Please keep your first-born, I already have one.

My confusion is more on the conceptual level. The only difference between the two cases is the centripetal acceleration in the banked turn case. This leads to a contact force in the x direction. So, it shouldn't change the Y component of the normal force, which should have a magnitude of mg. But, if that magnitude of the normal force in the y direction is N*cos, then that value will increase as the normal force increases, which occurs when the velocity increases. But how can that be if it has to stay equal to mg, which is a constant?

 

[jbriggs444]

My confusion is more on the conceptual level. The only difference between the two cases is the centripetal acceleration in the banked turn case. This leads to a contact force in the x direction. So, it shouldn't change the Y component of the normal force, which should have a magnitude of mg. But, if that magnitude of the normal force in the y direction is N*cos, then that value will increase as the normal force increases, which occurs when the velocity increases. But how can that be if it has to stay equal to mg, which is a constant?

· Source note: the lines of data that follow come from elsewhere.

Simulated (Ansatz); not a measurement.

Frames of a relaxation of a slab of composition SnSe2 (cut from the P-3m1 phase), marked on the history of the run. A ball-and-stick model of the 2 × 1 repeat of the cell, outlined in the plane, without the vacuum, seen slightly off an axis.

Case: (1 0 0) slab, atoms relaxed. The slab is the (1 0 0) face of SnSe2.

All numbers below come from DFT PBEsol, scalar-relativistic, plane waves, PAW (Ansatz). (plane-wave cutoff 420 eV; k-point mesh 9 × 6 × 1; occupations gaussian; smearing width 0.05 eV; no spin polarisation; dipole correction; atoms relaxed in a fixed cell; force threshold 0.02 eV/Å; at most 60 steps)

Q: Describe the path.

If there is no friction then any increase in normal force must be accompanied by an increase in the bank angle. You cannot just change the one without also adjusting the other. Otherwise the car will not stay on the track.

One could use a bowl-shaped track and have the car simply ride higher on the track, thereby semi-automatically adjusting the bank angle.

 

[kuruman]

My confusion is more on the conceptual level. The only difference between the two cases is the centripetal acceleration in the banked turn case. This leads to a contact force in the x direction. So, it shouldn't change the Y component of the normal force, which should have a magnitude of mg. But, if that magnitude of the normal force in the y direction is N*cos, then that value will increase as the normal force increases, which occurs when the velocity increases. But how can that be if it has to stay equal to mg, which is a constant?

Are you comparing the frictionless banked curve with the block at rest on an incline? If so, then in both cases the incline exerts a force equal to mg in the vertical direction. The difference is that in the banked curve case, the incline exerts and additional horizontal force mv²/r towards the center of the circular path whereas in the other case the incline exerts zero horizontal force. I am repeating what @jbriggs444 said, only differently.

 

[jon4444]

Are you comparing the frictionless banked curve with the block at rest on an incline? If so, then in both cases the incline exerts a force equal to mg in the vertical direction. The difference is that in the banked curve case, the incline exerts and additional horizontal force mv²/r towards the center of the circular path whereas in the other case the incline exerts zero horizontal force. I am repeating what @jbriggs444 said, only differently.

Yes, but then why in the banked curve case does the vertical component of the normal force equal N/(cos theta), which should increase with increasing velocity, but at the same time equal mg, which is a constant?

 

[jbriggs444]

Yes, but then why in the banked curve case does the vertical component of the normal force equal N/(cos theta), which should increase with increasing velocity, but at the same time equal mg, which is a constant?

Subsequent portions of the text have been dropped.